A Page from His Book  

Who are these talmidei chachamin who have dedicated their talents, time, and skill to disseminate someone else’s Torah? 


Project Coordinator: Shmuel Botnick

Lifetime Contract

The scribe: Rabbi Yehoshua Hartman
The sefer: Machon Yerushalayim’s annotated Maharal series

Last week, Rabbi Yehoshua Hartman put out his 40th annotated volume of the writings of the 16th-century gadol the Maharal, Rav Yehudah ben Betzalel Loew: Drush al HaTorah, focusing on Matan Torah. The drashah was delivered on Shavuos 1592 in the Polish city of Pozna. As the 40 volumes to date attest, Rabbi Hartman has long since made peace with the fact that he has a “lifetime contract” with the Maharal, whose corpus of writing contains more words than the entire Talmud.

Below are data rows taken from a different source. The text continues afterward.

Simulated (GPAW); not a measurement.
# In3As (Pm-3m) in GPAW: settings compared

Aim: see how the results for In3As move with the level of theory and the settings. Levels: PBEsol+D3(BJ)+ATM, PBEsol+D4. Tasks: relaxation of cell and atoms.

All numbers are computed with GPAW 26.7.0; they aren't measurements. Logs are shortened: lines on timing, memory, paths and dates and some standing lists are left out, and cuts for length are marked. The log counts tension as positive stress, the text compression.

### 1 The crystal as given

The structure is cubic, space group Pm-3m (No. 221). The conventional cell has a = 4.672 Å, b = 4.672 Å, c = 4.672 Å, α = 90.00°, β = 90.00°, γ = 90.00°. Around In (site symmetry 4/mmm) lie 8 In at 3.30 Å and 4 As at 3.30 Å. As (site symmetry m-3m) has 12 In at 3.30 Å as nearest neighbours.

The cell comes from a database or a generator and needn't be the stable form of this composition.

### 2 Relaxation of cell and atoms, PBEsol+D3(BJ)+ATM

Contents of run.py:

Even should he complete annotated volumes (actually multi-volumes) of each of the Maharal’s seforim, Rabbi Hartman is contemplating subsequent volumes in which he will gather all the Maharal’s writings on particular mitzvos — Shabbos, tefillin, bris milah, tzitzis, birchos haTorah, tefillah — and show how all the Maharal’s statements on that mitzvah derive from a common root.

The writings of the Maharal, Rabbi Hartman says, “are addicting. They open your mind and elevate you.” He points to Rav Yosef Engel, author of Atwan d’Oraisa, and one of the great lamdanim of the last 150 years, who attributed his entire method of learning to the Maharal.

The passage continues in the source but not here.